Give Me an iPad Mini for Christmas

How Apple, Amazon and Google will compete for your holiday shopping dollars.

Are you ready to have your computing world rocked again? Two weeks ago, Seattle-based e-tail leviathan Amazon sent out an announcement that rightly sent tremors throughout the publishing and consumer electronics worlds: It would be holding a press event on September 6th in Santa Monica.

The invite, which has made the rounds on the Internet, is vague—even by the standards of tech event announcements. But the consensus among the techblogerati is that there’s a new Kindle Fire on the way. It would be deeply surprising if that weren’t the case. It’s easy to forget that it’s been not quite a year since Amazon unveiled the first Kindle Fire, the tablet computer cousin to Amazon’s Kindle e-reading devices, and the diminutive (seven-inch), budget-priced ($200) challenger to Apple’s bigger (10-inch), pricier ($500 and up) category-defining iPad.
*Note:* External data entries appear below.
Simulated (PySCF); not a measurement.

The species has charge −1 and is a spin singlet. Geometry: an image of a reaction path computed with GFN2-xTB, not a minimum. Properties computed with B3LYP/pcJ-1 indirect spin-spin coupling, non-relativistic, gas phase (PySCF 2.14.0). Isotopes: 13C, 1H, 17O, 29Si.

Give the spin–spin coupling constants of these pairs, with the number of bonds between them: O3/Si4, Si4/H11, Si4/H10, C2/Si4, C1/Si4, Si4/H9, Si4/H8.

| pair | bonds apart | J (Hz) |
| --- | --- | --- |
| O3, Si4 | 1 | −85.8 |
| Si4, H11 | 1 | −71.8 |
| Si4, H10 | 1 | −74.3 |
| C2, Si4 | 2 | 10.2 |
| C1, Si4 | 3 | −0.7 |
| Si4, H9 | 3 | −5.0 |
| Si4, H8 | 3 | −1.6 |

And since that announcement—which precluded Barnes & Noble’s leap into the tabletsphere with a comparable Nook device—we had a holiday season that flipped the publishing and gadget worlds on their heads. Between November 2011 and January 2012 the number of Americans reading ebooks and owning e-reading devices grew rapidly, and there was a sea change from a society where owning a tablet was something fancypeople did to one where just about anyone might.

If all that upheaval was about all you could stand, hold on to your hat: It’s all about to get nuttier. The upcoming holiday season device bonanza (yes, we’re now obliged to start thinking about that in September) will also include:

• A well-received, July-released budget seven-inch tablet from Google (the Nexus 7) that, according to reviews, doesn’t perform like a budget tablet. Google’s Nexus 7 (manufactured by Asus) runs Google’s Android operating system (so does the Kindle Fire, but it’s a stripped-down version), and Google has merged its music, movie, books, magazine and app retailing operations into the streamlined “Google Play,” a one-stop digital content shop. (A version of the device that supports 3G is reportedly en route.)

• The rumored Kindle Fire 2 which, not for nothing, has reportedly dropped Google’s ubiquitous mapping apps for Nokia’s. There are also rumors afloat that Amazon is working on a two-sided tablet, which would include an LCD screen on one side for computing or nighttime functionality, and an e-ink screen on the other for easier reading of novels and reading in sunlight. We’ll know more on September 6th.

• Apple’s long-awaited iPhone 5, which will reportedly be announced next week, September 12th and released on September 21st.

• Apple’s long-rumored miniature iPad, after months of denials that the company was working on a device to compete in the smaller world of the Kindle Fire, Nook Tablet and Google Nexus 7. The company’s change of heart—it had seemed reluctant to slum with the Android crowd, likely the residue of Steve Jobs’s bloodlust for the Android OS—was likely spurred by the aforementioned device’s brisk business, as Apple is allegedly prepping for a second blockbuster unveiling in October, this time of its iPad “Mini” (which hopefully will not re-spark these jokes.)

• And the door is still open for Kobo (the Canadian e-reader/tablet company that just reached an agreement to sell devices and e-books through independent bookstores) and Barnes and Noble (which just announced its Nook will be entering the U.K. market) and Microsoft (which just partnered with Barnes and Noble, and which is prepping to release its Surface tablet) to make some noise in the space.

All of which is to say that in a few short years, we’ve gone from people making iTampon jokes and Steve Jobs predicting the demise of the Kindle because “people don’t read anymore” to people fretting over which lean-back computing/reading device is right for them.

I, personally, have seen my household go from zero such devices to three (a Nook Simple Touch, which I love; the new iPad, which I adore; and my previously luddite fiance’s new Kindle Touch, which she’s in love with).

All of which means we’re all looking at a further, deeper shift in the way we consume books, magazines and all other manner of content. It should be exciting news for consumers, and a wild ride for publishers, libraries, bookstores, newsstands and anyone else dealing in printed material. Though I wonder how many people, kinda like me, have just figured out which of last year’s devices to drop a few c-notes on, and will be sitting this round out completely (not that I’m not a little bit tempted to drop a hundred on that newish Nook that glows).